One of the most persistent tics of the passive-aggressive press is its denials of its power, that it doesn't run the country, or at least try to run the country. All that journalism-school boilerplate about how the media is merely a watchdog, or like it's the BASF of democracy, you know, it doesn't make everything, it just makes the secret ingredient that makes everything better? Baloney. Some of us signed up for the media-criticism business because the media want to pretend they're not major players in the political process that make every other actor in the political system try to figure out how to capture the warm glow of media adulation, or at least avoid it like an obstacle course. So when Dow Jones Chairman Peter Kann wrote an editorial on the press (see it over on his company's Opinion Journal), I liked the end the best:
The press is at least partially responsible for greater public skepticism toward traditional institutions in America. But the truth, not lost on our public, is that the press is a large and powerful institution, too: "60 Minutes" is more powerful than almost all of the subjects it exposes. This newspaper, arguably, has more influence on national economic policy than do most corporations. Networks are owned by giant industrial corporations, magazines by entertainment conglomerates, and most newspapers by national chains. Given these realities, we cannot plausibly pretend to be a David out there smiting Goliaths and expect the public to believe it.

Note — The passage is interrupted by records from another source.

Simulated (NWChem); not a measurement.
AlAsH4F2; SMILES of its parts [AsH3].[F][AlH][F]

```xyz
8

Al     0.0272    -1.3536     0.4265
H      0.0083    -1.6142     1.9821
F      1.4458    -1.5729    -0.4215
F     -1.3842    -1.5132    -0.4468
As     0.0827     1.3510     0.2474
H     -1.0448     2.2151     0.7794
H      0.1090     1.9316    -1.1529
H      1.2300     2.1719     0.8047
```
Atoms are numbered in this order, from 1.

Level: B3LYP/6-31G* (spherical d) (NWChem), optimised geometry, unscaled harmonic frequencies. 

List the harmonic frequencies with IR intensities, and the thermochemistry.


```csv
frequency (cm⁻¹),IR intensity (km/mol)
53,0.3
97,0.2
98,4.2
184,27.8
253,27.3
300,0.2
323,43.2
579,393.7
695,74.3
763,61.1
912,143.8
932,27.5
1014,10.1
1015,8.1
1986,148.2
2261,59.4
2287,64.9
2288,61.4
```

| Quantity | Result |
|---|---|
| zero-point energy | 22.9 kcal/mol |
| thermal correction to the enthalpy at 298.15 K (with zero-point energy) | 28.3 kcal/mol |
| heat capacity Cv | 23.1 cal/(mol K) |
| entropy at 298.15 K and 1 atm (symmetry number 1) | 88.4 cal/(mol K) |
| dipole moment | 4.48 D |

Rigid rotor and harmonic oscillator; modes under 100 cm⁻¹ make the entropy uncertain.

The beginning's pretty darn good, too:
Thomas Jefferson, a better president than we've had in a very long time, penned a line back in 1787: "Were it left to me to decide whether we should have a government without newspapers or newspapers without government, I would not hesitate a moment to prefer the latter." By 1807, in his seventh year as president and after seven years of being subjected to severe press criticism, he wrote: "I deplore the putrid state into which our newspapers have passed, and the malignity, the vulgarity and the mendacious spirit of those who write them."
You'll be relieved to know that Jefferson did remain true to his primary principle: "The press," he concluded, "is an evil for which there is no remedy. Liberty depends upon freedom of the press and that cannot be limited without being lost." He was right then, and we are right now, to prefer a free press, however flawed, to any controlled alternative. Still, as we watched CNN flashing its pre-election logos each day--"Broken Borders," "Broken Government," "Broken Politics," Broken Everything--I can't help thinking the media, too, is in need of some mending.
In between is a decent list of the foibles and follies that trouble most media navel-gazing sessions, but all these problems are worth discussing -- especially when the fever of media arrogance about "broken" everything else needs to be broken.